Treasuries and Energy

Discussion in 'Financial Futures' started by bone, Oct 7, 2009.

  1. jem

    jem

    In order to embark on a spread trading program... do I have to commit to 3 AM TO 1 PM (California) time frame and how much money would I need in my trading account to make a spread trading effort worth while.


    I was once a consistently profitable full time daytrader.

    I now swing trade.

    Screen time does come with an opportunity cost for me. But, I do love trading.
     
    #11     Nov 19, 2009
  2. bone

    bone

    Generally speaking, the capital requirements for spread trading are less than directional trading if your execution costs (commissions) can be properly managed. Naturally, your execution costs are doubled to trade a pair in equities or futures, but in the case of many futures clearing firms the intraday margin requirements are reduced depending on the composition of the spread legs.

    For example, with IB's rates, you can make equity share spreads work quite well. With IB's futures rates, for example, I would steer my clients into spread combinations with a very good execution versus risk/reward skew - like natural gas spreads, crack spreads, certain equity index spreads, most currency spreads, and few longer duration treasury spread combinations.

    I take each client's needs into account, and generally design things around his or her unique requirements.

    http://www.spreadprofessor.com
     
    #12     Nov 19, 2009
  3. bone

    bone

    In terms of timezones, I have two clients in Australia, one client in London, and several clients in the U.S. scattered from coast to coast. Hasn't been an issue yet. We do individual and group webinars using live webinar video with Skype for the audio, and the times are usually in the weekday evenings or anytime the client would like on the weekends.

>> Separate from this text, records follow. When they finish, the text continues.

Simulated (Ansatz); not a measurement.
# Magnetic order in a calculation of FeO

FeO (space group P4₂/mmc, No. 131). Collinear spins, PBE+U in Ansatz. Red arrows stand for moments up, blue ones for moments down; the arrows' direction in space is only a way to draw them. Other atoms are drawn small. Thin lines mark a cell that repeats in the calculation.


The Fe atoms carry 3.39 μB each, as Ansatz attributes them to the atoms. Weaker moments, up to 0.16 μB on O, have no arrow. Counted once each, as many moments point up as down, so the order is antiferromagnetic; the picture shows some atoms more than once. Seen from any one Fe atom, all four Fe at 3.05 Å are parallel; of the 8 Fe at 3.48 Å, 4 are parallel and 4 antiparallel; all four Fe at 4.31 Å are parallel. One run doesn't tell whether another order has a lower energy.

    I've got clients trading spread combinations on every listed exchange in the world - including Kospi, Osaka, SFX, and SFE. Clients are using TT, CQG, IB, and some brokerage-provided platforms for execution. Some of my clients are proprietary, some are institutional, some manage money, and some trade their own accounts.

    In terms of employment agreements, since I am essentially a paid technical consultant for the client and take no other fees or revenues other than the initial consulting fee, conflicts of interest haven't been an issue to date. Generally speaking I'm a giver and not a taker.